|History of Brazil|
Coronelism, from the term Coronelismo (Portuguese pronunciation: [koɾoneˈlismu]) was the Brazilian political machine during the Old Republic (1889–1930), also known as the "rule of the colonels", responsible for the centralization of the political power in the hands of a locally dominant oligarch, known as a coronel, who would dispense favors in return for loyalty.
The patron-client political machines of the countryside enabled agrarian oligarchs, especially coffee planters in the dominant state of São Paulo to dominate state structures to their advantage, particularly the weak central state structures that effectively devolved power to local agrarian oligarchies.

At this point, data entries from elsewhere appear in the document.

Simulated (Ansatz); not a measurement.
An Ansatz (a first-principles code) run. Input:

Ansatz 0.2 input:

In time, growing trade, commerce, and industry in São Paulo state would serve to undermine the domination of the republic's politics by the São Paulo landed gentry (dominated by the coffee industry) and Minas Gerais (dominated by dairy interests)—known then by observers as the coffee with milk (café com leite) politics. Under Getúlio Vargas, Brazil moved toward a more centralized state structure that has served to regularize and modernize state governments, moving toward universal suffrage and secret ballots, gradually freeing Brazilian politics from the grips of coronelismo. However, the legacy of the oligarchies is still strongly visible in what is described as Neo-Coronelism or electronic coronelism. Brazilian politics is still known for being highly patrimonial, oligarchic, and personalistic.